Zirzow scores team-high 18 points in loss

After winning three of its last five games, the Lady Cardinals fell to Hillsdale University on Saturday night.

SVSU was up by two with 7:01 left in regulation, but the team wasn’t able to make a comeback after the Chargers made four 3-pointers within a three-minute time span, falling by a score of 71-59.

“When it was time to really decide who was going to win that game, Hillsdale made the plays to do it,” said head coach Jamie Pewinski.

The Lady Cardinals have now lost three of their last six and sit at 6-18 overall and 4-13 in the GLIAC. With the win, the Chargers improve to SVSU shot 45.3 percent from the field, 68.4 percent from the free-throw line, 18.2 percent from behind the arch and committed 21 turnovers.

“We don’t shoot an extremely high percentage anyways, and we tend to play a little slower at times,” Pewinski said. “You miss out on those possessions and you just don’t get yourself a really good chance to be able to win.”

The Lady Cardinals took the early lead before the two teams battled for the remainder of the half.

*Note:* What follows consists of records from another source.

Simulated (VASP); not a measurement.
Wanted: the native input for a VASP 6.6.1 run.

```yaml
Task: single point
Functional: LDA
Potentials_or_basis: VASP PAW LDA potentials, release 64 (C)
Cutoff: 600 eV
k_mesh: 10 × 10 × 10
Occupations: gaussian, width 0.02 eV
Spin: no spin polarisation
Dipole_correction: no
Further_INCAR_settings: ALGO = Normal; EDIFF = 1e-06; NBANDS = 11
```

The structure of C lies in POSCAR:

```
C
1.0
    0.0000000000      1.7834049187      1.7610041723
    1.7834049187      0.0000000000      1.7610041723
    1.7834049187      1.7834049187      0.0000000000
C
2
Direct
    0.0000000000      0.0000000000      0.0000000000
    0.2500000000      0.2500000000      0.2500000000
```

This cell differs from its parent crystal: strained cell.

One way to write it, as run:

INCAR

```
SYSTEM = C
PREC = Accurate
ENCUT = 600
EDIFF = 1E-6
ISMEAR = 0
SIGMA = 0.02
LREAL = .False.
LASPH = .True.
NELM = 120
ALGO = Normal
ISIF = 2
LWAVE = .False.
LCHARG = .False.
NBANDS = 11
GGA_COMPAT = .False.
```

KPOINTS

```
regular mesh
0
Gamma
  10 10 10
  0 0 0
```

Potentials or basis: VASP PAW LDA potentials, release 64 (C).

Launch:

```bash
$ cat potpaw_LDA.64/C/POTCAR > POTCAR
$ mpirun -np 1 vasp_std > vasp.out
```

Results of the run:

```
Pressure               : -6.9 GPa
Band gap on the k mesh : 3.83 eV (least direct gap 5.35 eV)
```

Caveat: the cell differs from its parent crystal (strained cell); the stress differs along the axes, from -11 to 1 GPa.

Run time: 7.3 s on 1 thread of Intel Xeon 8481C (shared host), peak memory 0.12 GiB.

“In the first half, we were shooting OK, we were playing all right when we got shots, but we would go stretches where we would turn it over five or six times in a row, and you just have no chance of winning,” Pewinski said.

With 3:33 left in the half, freshmen forward Samantha Zirzow scored 10 points to bring the Cardinals to within four going into the half, 34-30.

“We’re putting a lot of pressure on her as a freshmen to really make plays for us and be someone offensively that we can count on,” Pewinski said. “In the last couple of weeks she’s really stepped up.”

Zirzow ended the night with a team-high 18 points.

After the break, the Lady Cardinals slowly battled their way back into the game.

With 9:07 left in regulation, junior center Grace Herzog made a layup that tied the game up for the first time since the first five minutes of the game.

“In the second half, I felt we did a little better of a job,” Pewinski said. “There’s just that stretch there where we lose focus, we don’t pay attention to what we’re doing and we make stupid turnovers.

“We’re not throwing it away, which helps a little bit, but it puts a lot of pressure on your defense to really get stops.”

The teams battled back and forth for three minutes before Hillsdale’s freshman guard Kadie Lowery sank a three-pointer to put the team up by five, 62-57.

In the next three minutes, Lowery sank two more threes and junior guard Leah Jones added one more, putting the Chargers up 71-59. Both Lowery and Jones ended the night with 12 points.

“The biggest part of that was number 14, Harrison, was really making plays for them,” Pewinski said. “She didn’t score a lot, but she did what seniors do – when someone’s trying to take away your points, you drive and make plays for your teammates, and that’s what she did.”

Unable to come back from this attack, the Lady Cardinals fell to the Chargers 72-63.

Pewinski said that while the team hasn’t learned how to knuckle down in close matchups, it is getting better.

“We haven’t been in this situation of a lot of close games. We haven’t been where we have a team on the ropes,” Pewinski said. “We have to have that knockout punch, but we don’t know how to do it.

“You have to play smarter, you have to play tougher, you have to really knuckle down and play better defense and not give the other team a chance.”

The Lady Cardinals will be back in action Thursday, Feb. 23, when head to the Upper Peninsula to face Michigan Tech. Tipoff is at 5:30 p.m.